Time Series Models

While standard regression we must assume observations are independent from one another, but with time series data we expect that neighboring observations are correlated. Time series analysis helps organizations understand the underlying causes of trends or systemic patterns over time. A time series is simply a set of statistics that is collected at regular intervals which we can use too obtain valid inferences. Ex. the daily number of live births or death.

A Single Observation of Stochastic Process

A Stochastic process is a (possibly) infinite sequence of variables ordered in time {Y₀, Y₁, Y₂ ...}. A time series is a single realization of a stochastic process. We want to make inference about the properties of the underlying stochastic process from a single observation.

There are two assumptions in time series analysis:

The data sequence is stationary. This means if all the times are shifted by the same amount, the probability distribution remains the same; meaning it depends on relative and not absolute values. In other terms:
\( (X_{t_1}, ... , X_{t_k}) =(X_{t_{1 + h}}, ... , X_{t_{k + h}}) \)
for all time points t and integer h
Under this assumption we can use the replication over time to make inferences about the common mean, variance, and other statistics. Additionally, the degree of independence increases as the time interval between two observations increases.
Ergodicity - the ability to make valid probability statements by looking over time rather than across replicates across one time.

Auto-correlation

A consequence of independence when observations are far apart enough in time is that we can use the auto-correlation function as a measure of dependence of the observations over time.

Let us define the covaraiance between time points at lag k as:
\(\gamma(k) = Cov(Y_{k+1}, Y_1) = Cov(Y_{k+2}, Y_2) \)

And from that we can define the autocorrelation function as:
\( \rho(k) = \gamma(k) / \gamma(0) = corr(X_t, X_{t+k}) \)

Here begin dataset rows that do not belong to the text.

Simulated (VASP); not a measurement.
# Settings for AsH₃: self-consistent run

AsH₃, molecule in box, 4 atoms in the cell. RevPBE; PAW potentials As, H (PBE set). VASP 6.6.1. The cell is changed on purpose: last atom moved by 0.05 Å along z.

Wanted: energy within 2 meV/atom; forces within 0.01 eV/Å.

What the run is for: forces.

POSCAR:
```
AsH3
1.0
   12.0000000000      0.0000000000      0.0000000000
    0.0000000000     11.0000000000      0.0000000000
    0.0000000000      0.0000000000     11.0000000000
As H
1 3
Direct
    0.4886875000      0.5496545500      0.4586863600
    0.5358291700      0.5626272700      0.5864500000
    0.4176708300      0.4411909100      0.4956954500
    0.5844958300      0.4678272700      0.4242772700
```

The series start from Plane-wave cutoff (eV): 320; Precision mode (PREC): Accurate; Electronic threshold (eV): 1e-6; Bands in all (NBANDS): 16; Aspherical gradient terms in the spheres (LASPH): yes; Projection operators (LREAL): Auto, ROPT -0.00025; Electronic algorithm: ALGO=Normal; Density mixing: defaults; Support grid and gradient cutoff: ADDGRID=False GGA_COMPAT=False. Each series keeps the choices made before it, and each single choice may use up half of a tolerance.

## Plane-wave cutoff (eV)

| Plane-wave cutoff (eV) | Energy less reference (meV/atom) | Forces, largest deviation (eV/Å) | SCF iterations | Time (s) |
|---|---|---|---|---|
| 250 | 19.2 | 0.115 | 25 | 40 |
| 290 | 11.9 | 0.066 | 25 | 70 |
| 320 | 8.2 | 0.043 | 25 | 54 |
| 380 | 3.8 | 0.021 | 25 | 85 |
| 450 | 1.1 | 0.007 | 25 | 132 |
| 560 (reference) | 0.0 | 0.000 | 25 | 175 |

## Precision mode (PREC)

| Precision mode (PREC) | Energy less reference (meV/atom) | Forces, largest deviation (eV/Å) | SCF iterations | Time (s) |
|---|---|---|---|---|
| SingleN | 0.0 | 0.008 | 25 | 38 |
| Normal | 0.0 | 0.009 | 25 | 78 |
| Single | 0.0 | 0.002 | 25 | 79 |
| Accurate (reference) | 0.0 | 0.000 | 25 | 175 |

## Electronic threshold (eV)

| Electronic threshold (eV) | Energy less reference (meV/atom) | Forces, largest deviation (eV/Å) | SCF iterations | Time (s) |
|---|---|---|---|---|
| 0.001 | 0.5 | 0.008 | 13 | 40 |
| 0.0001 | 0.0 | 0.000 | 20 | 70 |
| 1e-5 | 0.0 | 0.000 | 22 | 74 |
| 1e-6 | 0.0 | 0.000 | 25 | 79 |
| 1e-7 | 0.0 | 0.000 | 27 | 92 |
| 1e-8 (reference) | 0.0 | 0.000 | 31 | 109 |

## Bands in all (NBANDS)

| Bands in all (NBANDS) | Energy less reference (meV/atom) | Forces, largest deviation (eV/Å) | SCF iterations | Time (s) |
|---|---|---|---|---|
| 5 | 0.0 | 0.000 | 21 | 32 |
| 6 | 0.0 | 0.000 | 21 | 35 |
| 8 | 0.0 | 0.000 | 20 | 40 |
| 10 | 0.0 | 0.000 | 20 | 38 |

We can also take a partial autocorrelation which is a conditional correlation. This is the correlation between two variables under the assumption that we know and take into account the values of some other set of variables.

Partial autocorrelation can be imagined as the correlation between the series and its lag, after excluding the contributions from the intermediate lags. So, PACF sort of conveys the pure correlation between a lag and the series. That way, you will know if that lag is needed in the AR term or not.

Auto-regressive Processes

An autoregressive process of order p is denoted by AR(p) is defined by

\( Y_t = \phi_1 Y_{t-1} + \phi_2 Y_{t-2} + ... + \phi_p Y_{t-p} - \epsilon_t \)
with \(\epsilon_t \) ~ N(0, 𝜎²)

Or in other terms:
\( Y_t = \sum_{r=1}^{p} \phi_r Y_{t-r} + \epsilon_t \)
Where phis are a fixed constants

The outcome only depends on its own lags.

Moving Average Process

A time series Y_t is called a moving average process of order q (MA(q)) if:
\( Y_t = \sum_q^{s=0} \theta_s \epsilon_{t-s} \)
where thetas are a fixed constraint, theta_0 = 1

The sequence \(\epsilon_t\) consisting of independent random variables with mean 0 and variance \(\sigma^2\) are called white noise. It is a second order stationary series with \(\gamma_0 = \sigma^2 \) and \(\gamma_k = 0 \) for k != 0

The outcome depends only on the lagged forecast errors.

ARMA Models

ARIMA, short for ‘Auto Regressive Integrated Moving Average’ is actually a class of models that ‘explains’ a given time series based on its own past values, that is, its own lags and the lagged forecast errors, so that equation can be used to forecast future values.

An ARIMA model is characterized by 3 terms: p, d, q

p is the order of the AR term; It refers to the number of lags of Y to be used as predictors.
q is the order of the MA term; the number of lagged forecast errors that should go into the ARIMA Model.
d is the number of differencing required to make the time series stationary.